Mobile at home

ACTA/ACAL International Conference
Perth, Australia
7-11 April, 2016

Normally when I present at a conference, there is some combination of planes, trains, busses and taxis involved in getting there. So it’s a rare pleasure to be able to walk to a conference venue from my apartment, as was the case when I presented a keynote session, Yet another literacy? Mobile devices, mobile learning, and mobile literacy, at the well-attended ACTA/ACAL Conference in my hometown of Perth.

The theme of the conference was Diversity: Exchanging Ways of Being. Mobile devices are of course a technology that is opening up increasing diversity in educational approaches, content, and settings. In my keynote, I argued that, in order to help our students gain the most from learning experiences with mobile devices, and at the same time to prepare them for their future lives in a mobile, digitally mediated world, we need to support the development of their mobile literacy. In one way, it’s a newly emerging literacy. But in another way, as a macroliteracy composed of existing literacies – like information literacy, multimodal literacy, network literacy, and code literacy – it is not as new as it seems. It is, however, crucial to ensure that there is a level of critical awareness embedded in students’ mobile literacy, so that they learn to ask critical questions about about our mobile devices and their political, economic, social, health and environmental implications.

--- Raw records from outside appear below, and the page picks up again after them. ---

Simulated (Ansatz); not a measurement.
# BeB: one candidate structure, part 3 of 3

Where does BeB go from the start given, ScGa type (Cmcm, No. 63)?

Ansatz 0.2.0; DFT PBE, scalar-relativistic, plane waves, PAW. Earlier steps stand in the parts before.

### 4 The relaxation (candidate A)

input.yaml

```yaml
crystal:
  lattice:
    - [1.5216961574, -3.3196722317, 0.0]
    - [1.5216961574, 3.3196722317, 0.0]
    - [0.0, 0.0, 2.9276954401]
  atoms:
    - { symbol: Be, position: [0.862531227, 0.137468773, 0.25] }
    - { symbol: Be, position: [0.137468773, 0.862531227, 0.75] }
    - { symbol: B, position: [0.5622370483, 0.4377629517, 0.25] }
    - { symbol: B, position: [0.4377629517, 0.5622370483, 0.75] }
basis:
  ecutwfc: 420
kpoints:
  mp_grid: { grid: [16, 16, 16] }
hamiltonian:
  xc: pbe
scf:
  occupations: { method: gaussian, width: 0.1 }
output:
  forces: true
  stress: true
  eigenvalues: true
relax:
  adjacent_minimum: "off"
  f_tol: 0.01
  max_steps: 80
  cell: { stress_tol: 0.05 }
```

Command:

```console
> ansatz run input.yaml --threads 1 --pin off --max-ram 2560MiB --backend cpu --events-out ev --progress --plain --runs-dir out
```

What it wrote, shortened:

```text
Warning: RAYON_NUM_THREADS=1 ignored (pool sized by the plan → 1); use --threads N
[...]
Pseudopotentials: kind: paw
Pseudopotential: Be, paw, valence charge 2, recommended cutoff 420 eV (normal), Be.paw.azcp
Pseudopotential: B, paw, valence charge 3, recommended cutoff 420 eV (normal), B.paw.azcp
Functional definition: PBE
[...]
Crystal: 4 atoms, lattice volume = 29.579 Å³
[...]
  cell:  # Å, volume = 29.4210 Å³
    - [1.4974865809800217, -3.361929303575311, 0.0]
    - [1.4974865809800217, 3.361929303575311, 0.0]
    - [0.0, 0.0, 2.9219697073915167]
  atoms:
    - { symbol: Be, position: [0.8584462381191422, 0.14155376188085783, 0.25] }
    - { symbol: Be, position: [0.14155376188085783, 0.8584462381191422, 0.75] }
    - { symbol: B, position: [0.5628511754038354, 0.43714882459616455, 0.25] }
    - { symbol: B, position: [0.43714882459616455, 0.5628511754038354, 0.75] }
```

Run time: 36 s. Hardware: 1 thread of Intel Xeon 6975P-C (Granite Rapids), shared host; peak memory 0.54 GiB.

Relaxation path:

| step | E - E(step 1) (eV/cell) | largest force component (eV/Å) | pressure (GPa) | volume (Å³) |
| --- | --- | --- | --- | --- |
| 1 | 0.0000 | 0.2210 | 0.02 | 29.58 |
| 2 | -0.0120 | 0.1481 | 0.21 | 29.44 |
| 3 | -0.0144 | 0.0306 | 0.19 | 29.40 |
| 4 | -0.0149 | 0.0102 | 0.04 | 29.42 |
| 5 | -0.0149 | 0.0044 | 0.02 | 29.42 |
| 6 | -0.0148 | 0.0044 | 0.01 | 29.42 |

One of the disadvantages of attending a conference in your hometown is that, unfortunately, other commitments and obligations continue, so I was only able to participate in the conference for a couple of hours. That was enough, though, to have some interesting conversations with delegates, who were clearly inspired by the whole conference. It was great to see such a successful event taking place in Australia’s most isolated capital city.